Sunday, June 17, 2007

Beautiful Basil


Here we go again. It's 1am, I'm drunk out of my ass on good wine and 2 shots of expensive tequila (which is totally worth the money by the way, because it's got a very limited hangover), home, lamenting and stewing in a moshpit of memories and regrets.

Forsooth, there should be a comma between the eponymous 'Beautiful' and the eponymous 'Basil', because it's not a commentary on how attractive I am (as true as the case may be), but a sarcasm-laced verdict of how I've handled...oh, I don't know, the last ten years of my life? I'd say that's a fair estimate of how long I've fucked up and been in a state of fucked-up-edness.

Drinking and blogging. Why is it so attractive to me? I can't bear to read these entries in the morning and yet I can't get myself to delete them, as embarrassed as I maybe because I cling on to this belief that everything I write when I'm like this might be useful to me, years from now when I'm beyond cringing at my hapless attempts at acquiring some kind of life.

My biggest regret...well, right now, it's the cancellation of Carnivale, because I just saw the second season on DVD and it's quite brilliantly original. I suggest you all rent/ buy/ forage/ steal the boxset and spend a weekend watching it. Don't watch it with someone you love (because it's not happy) and don't wach it with someone you think is an idiot (because chances are you're right and they won't have the patience for it).

My biggest regret, in things that matter, is that I allowed myself to get this bitter.

Sure, there are reasons for it, good ones I guess. Vulnerability mixed with rage mixed with disappointment...the usual bullshit that life's so adept at throwing at you. But it's a faustian arrangement, allowing yourself to follow the anger, stirring it rather than putting it out and moving on. You think you're justified in your anger and you probably are but that's not the point. The point is the anger doesn't help you, it hurts you. Sure, maybe in the short term, it fools you into thinking you're stronger than whatever it is that's battering at your brain, but long-term? It's been invited into your soul and now you don't know how to live without it.

Even with the insomnia and the mania and the depression. Can't let go. Or won't.

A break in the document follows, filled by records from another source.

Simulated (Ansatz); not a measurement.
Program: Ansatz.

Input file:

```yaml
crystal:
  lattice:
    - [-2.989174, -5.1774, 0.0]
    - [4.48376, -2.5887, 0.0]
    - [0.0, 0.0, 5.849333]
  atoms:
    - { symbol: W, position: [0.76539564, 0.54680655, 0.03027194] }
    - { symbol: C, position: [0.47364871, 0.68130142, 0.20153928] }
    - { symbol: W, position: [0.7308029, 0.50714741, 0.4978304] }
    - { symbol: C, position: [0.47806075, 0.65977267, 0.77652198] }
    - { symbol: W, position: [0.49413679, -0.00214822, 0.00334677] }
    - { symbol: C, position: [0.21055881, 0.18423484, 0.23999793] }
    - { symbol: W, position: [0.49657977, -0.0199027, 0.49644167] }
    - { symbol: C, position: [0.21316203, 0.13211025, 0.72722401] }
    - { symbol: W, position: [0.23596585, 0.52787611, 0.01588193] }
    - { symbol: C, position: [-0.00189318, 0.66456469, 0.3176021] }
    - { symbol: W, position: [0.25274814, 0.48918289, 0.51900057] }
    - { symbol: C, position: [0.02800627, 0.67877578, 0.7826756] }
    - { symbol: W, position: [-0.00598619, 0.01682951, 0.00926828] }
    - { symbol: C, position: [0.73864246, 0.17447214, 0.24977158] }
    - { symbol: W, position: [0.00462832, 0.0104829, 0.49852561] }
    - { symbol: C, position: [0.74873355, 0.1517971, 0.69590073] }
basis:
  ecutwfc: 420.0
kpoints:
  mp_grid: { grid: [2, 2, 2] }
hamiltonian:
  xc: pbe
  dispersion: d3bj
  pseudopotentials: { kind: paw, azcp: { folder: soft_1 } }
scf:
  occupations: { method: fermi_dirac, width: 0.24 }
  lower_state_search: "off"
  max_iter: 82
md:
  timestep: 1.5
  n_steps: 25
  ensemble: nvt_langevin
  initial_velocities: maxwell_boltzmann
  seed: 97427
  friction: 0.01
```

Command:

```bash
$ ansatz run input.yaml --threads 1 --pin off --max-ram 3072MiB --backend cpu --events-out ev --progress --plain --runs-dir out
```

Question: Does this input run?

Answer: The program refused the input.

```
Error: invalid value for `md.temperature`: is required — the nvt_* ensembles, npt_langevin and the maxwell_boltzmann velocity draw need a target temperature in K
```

Speaking of depression, I'm developing a fixation on the depression: the dustbowl era of the United States, Grapes of Wrath, O Brother, Where Art Thou? and, of course, Carnivale. I love that combination of hopelessness and mysticism and desperation. It's a real inspiration not to get too...well, depressed.

Beautiful, Basil. Just beautiful.

5 Comments:

Anonymous Anonymous said...

Beautiful, Basil. Just beautiful. The post, I mean. Particularly the "following the anger" bit, which is generalizable to most negative emotions... Just a great lesson to those who would listen.

These entries remind me of Herman Hesse's Steppenwolf, which I'm sure you've read -- if you haven't, drop everything and do it, right now!

3:12 AM  
Blogger Daysleeper said...

chocolate helps.

7:40 AM  
Blogger Basil Epicurus said...

Zoss: Long time..where do you vanish to? I read Steppenwolf a few years ago and was pleasantly surprised (because I couldn't endure Siddharta). Well, pleasantly might be the wrong word considering its theme, but I remember thinking Haller's split made perfect sense to anyone who couldn't match (or even felt the need to match) the inner with the outer. I also remember thinking Hermine was a bit of a cock tease.

Daysleeper: I ate two lion bars last night. Chocolate doesn't hurt but it doesn't help me either.

3:02 PM  
Blogger Forsoothsayer said...

you'd want to read some faulkner. generally, i love books about the american south. they do good desperation.

we don't mind if u drink and blog. bel3aks, u should congratulate urself that you are so coherent and eleoquent at these times. tell yourself it's cos your brain is logical way down :)

3:17 PM  
Blogger Basil Epicurus said...

I've wanted to try and read some of Faulkner's stuff but he has a reputation for being a difficult read. Maybe I'll give him a try.

I really recommend Carson McCullers' The Heart Is a Lonely Hunter, a true Southern masterpiece. Despite it belonging to the Oprah Book Club, it's a great example of southern fiction that combines heartfelt sentiment with cutting social commentary.